Thought and Action

Introduction

I would guess that most of us have experienced that sense of fulfillment that comes when our actions in life and on the world truly align with our declared beliefs and values. Such fulfillment is especially true when the actions we had to take were difficult ones, where we knew we had to do what was right.

In this month’s blog, I want to explore the necessity of how our actions should align with what we believe, particularly those beliefs that we hold at our core, ones we believe that define pretty much who we are. Our core beliefs should dictate and frame our actions. Although we’ll never be perfect in such an alignment on this side of life (speaking as a Christian here), to the extent that our actions align with our core beliefs, we will much more likely find fulfillment in the way we live. Such a way of living can be called many things. Honesty, ethical, dependable, and most of all a life filled with integrity come to mind as apt descriptors.

To seek to act – to live out fully as much as possible – in alignment with our beliefs is a difficult undertaking. To the extent that we do so, we can possibly experience, in addition to a sense of fulfillment, lives of empowerment, efficacy, and the sense that we have pursued well-lived and meaningful lives.

Core Values

I have written about counseling and valuation more than once on this blog. Suffice it say, what we call our core beliefs, those that define and describe who we are or who we would like to be, can also be called our core values. Core beliefs make up how we would choose to live and act regardless of what life throws at us. That is a tall order. What can sting us to the core, or sink like a sharp blade deep into our soul, are our realizations that in the midst of tough times that life sends our way, we abandoned what we held to be foundational beliefs about how we understand ourselves, the ways in which we hope to act toward others, and how we desire to live in the world. In a word, we have abandoned our worldview.

Now one could offer the legitimate critique that if time after time we abandoned what we claim to hold as true deep in our soul during life’s challenges that test our claims, then we really don’t value what we claim to value. No doubt, we may find at times that we have inculcated values that we claim to hold without really critiquing for ourselves whether or not we truly value what we claim. That’s another concern all together.
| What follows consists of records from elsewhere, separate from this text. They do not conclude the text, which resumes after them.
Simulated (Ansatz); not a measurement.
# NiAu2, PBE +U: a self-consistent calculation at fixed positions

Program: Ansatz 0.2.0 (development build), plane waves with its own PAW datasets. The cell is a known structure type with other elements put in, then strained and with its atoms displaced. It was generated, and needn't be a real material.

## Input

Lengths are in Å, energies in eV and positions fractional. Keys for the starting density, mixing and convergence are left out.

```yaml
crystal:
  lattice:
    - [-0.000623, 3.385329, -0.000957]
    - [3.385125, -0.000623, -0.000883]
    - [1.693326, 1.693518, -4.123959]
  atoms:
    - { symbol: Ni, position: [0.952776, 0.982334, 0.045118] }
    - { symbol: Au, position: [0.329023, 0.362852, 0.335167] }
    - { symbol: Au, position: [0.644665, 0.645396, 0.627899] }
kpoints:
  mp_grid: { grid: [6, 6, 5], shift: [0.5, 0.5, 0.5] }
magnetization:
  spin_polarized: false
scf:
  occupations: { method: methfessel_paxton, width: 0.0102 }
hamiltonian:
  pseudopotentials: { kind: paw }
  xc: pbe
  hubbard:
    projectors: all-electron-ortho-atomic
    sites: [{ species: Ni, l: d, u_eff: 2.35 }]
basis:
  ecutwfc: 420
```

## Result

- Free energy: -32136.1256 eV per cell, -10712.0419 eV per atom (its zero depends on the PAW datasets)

I want to take a different angle at possibly understanding what occurs when we fail in the face of life’s difficulties. Yes, we have claimed to have believed something that we deserted when tough times came at us. Welcome to life and its mix of successes and failures. Rather than totally giving up on what we claim to value when such failures occur, perhaps the truth is that what we value entails difficult ways of standing toward life. I know that is true for my own take on things. Why hold a value that doesn’t help me through difficult times? I don’t want to live by the value that hard times require our always backing out and not facing what life throws at us. That is, in fact, a value. It’s simply one with which I don’t want to align. That means when I say I want to live with courage, honesty, and integrity, I most likely will fail at living those values out many times in my life because they are difficult values by which to live. Would we have it any other way?

So the question becomes what do you hold as your core values and beliefs? What do you believe to be true? On what foundations does your view of truth stand? How do you see yourself living in alignment with what you claim to hold at your core? If your beliefs are difficult to hold during the cold, hard, and dry circumstances of life, you should not automatically assume that you don’t really believe what you claim to believe. Instead, such experiences may mean that what you believe and value are difficult paths to tread. Don’t automatically shun your beliefs because they are hard ones by which to live when life’s demands come at you.

A quote by Viktor Frankl has stuck with me over the years. In his work, Man’s Search for Meaning, he stated: It’s not what we demand of life that counts, but what life demands of us. That’s a difficult belief by which to live. But do you believe that it is true?

Faith and Life

I would be lying through my teeth if I said I believe that the power to live in alignment with what I value rests totally in me. I have written more than once on this blog that I am born-again Christian. No doubt that epithet raises many questions for people who might read this blog along with a ton of caricatures that readily pop into their mind.

The Christian life is a tough one by which to live if one truly chooses to live as God would have one live. But there is also a promise that God has made to those of us who have trusted him through Christ for our salvation. That promise is that he will grant us the power to live the way he wants us to live. The last thing that means, however, is that life will be made of easy pathways through which we can skip and play without any trip ups. For the fallen in life, moral failures are facts of life. They occur everyday for me. If I had to believe that every time I failed, then I really didn’t believe what I claim to believe, then I would have given up on my faith a long time ago.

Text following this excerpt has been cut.